McCallie expands; crime shrinks as school's 'buy-it' strategy works

The McCallie School has found an uncommon way to eliminate the crime and blight surrounding it on several sides: Buy the neighborhood.

The Chattanooga boarding school has quietly purchased the vast majority of the homes bounded by Anderson Avenue, Main Street and Dodds Avenue, a neighborhood that was once a crime-infested nook in the 600-home Ridgedale community that straddles Dodds Avenue.

"When I first worked over there, it was the worst area," said Sgt. Wayne Jefferson, who patrolled the Highland Park district more than a decade ago.

The school has bought about 220 properties since beginning the program in 1979, including roughly 60 homes since 2004, when current executive director of operations Bill Kropff took over his position.

"If a piece of property comes open to us, we buy it," Kropff said.

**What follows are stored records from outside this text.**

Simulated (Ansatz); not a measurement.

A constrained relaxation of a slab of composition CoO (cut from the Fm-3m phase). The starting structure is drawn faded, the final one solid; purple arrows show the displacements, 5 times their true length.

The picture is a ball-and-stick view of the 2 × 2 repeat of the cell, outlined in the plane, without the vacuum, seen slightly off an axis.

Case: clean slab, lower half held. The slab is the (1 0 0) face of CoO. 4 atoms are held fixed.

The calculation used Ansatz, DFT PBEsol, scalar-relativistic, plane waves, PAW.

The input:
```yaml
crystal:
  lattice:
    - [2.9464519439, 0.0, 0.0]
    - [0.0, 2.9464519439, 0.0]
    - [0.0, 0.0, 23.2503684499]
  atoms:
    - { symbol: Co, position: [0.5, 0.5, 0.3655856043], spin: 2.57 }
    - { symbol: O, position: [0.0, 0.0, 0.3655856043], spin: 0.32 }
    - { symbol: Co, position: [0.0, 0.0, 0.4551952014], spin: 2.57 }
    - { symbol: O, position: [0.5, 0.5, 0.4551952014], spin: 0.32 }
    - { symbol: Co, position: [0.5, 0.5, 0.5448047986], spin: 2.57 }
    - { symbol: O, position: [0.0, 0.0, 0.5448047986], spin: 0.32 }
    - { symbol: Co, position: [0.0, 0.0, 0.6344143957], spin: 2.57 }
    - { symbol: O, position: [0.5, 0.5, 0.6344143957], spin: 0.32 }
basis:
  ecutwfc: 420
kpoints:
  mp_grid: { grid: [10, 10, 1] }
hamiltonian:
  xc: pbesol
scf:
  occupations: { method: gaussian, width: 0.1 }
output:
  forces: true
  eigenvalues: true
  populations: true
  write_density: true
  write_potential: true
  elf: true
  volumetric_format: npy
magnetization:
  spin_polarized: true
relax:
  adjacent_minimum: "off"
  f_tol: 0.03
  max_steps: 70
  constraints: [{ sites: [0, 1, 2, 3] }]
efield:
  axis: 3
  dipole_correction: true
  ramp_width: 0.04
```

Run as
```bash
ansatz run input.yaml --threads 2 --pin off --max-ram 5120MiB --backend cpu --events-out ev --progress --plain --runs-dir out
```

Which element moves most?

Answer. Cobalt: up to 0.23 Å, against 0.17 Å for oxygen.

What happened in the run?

Between Anderson Avenue -- the traditional southern boundary of McCallie -- and Bennett Avenue, there are only two properties not owned by McCallie in an area that was once a block packed with dozens of homeowners. On the next block, between Bennett and East 12th Street, only one home is not owned by McCallie. And so on.

Entire blocks have been consolidated, bulldozed and turned into practice fields. Many of the homes that remain are inhabited by McCallie staff members, though about 30 independently owned properties are still left, including several businesses along Dodds Avenue.

Neighbors and school officials say the school's strategy has worked. Crime today is almost nonexistent on McCallie's south side, neighbors say, though the school still faces a challenge along its western Dodds Avenue border.

"This area was pretty well overrun with criminality when we started," said Gary Ball, vice president of the Ridgedale neighborhood association. "Now, we know there are still criminals in there, but it is more underground and not out in the open like it was then."

photo Formerly public roads are closed and gated in some residential areas around the McCallie School. The school has quietly expanded in recent years, buying up property between the campus and Main Street.

And despite a strategy that has diminished the area's population, the buyouts haven't generated much ill will from the neighborhood. That's due partially to how much safer the neighborhood is today, said homeowner Vince Rizzo. McCallie's security guards patrol the area 24 hours a day, he said, unlike the other side of Dodds, which he calls "crimeville."

"Honestly, I think it's safer here than in North Chattanooga," Rizzo said. "How many other places have 24-hour security? We're like a gated community without the gate."

Neighbors also like McCallie's soft-sell approach, Kropff said. He doesn't knock on doors asking to buy property, and he doesn't seek to change the minds of those uninterested in selling. What he does is keep his office door open and his cellphone on.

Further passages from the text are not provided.